Classic teamwork garnered Team Tribute, the best culinary specialists from the 1st Armored Division and Fort Bliss, several awards with their borderland-inspired menu at the 45th Annual Joint Culinary Training Exercise at Fort Lee, Virginia.
The team took home silver medals in two of the biggest professional categories in the competition, Military Hot Food Kitchen and Nutritional Hot Food, and a bronze medal in the Team Buffet professional category.
Fort Bliss Culinary Team, known as Team Tribute, faced off against more than 200 military chefs from all branches of service around the globe, showcasing their talents and honed skills in the largest military competition in North America sanctioned by the American Culinary Federation.
Their Borderland menu was inspired by the way the El Paso and Juárez communities had come together in the wake of tragedy and the team members wanted to pay homage by representing the very best cuisine that both communities have to offer, according to Sgt. 1st Class Fabian Murillo, a Los Angeles native and certified executive chef assigned to the 153rd Quartermaster Field Feeding Company. Murillo also received a commendation medal for Armed Forces Chef of the Year.

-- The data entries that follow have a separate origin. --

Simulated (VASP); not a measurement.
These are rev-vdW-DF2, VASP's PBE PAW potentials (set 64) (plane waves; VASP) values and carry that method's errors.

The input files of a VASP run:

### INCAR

“We wanted to pay tribute to the Borderlands on both sides of the border,” Murillo explained, noting that many of Team Tribute are first-generation Latinos. Inspired by the team’s heritage and culture, the special menu also pays tribute to Latino-Americans’ dual heritage.
Team Tribute brought home a silver medal for the Military Hot Food Kitchen event in which a five-person team must prepare 50 servings of a four-course meal from scratch within four hours; all preparation must be executed in an Army Mobile Kitchen Trailer (MKT).
This type of cooking platform is typically used to feed Soldiers in field environments, so winning a silver medal is a significant accomplishment for the team.
When Team Tribute is not competing, their collective culinary skills ensure readiness in the dining facilities on Fort Bliss and support Soldiers in garrison and on the field, according to Murillo. “The Army appreciates nutrition and what goes into your body,” he said. “We help nourish it so you can fight better, train better and be more efficient.”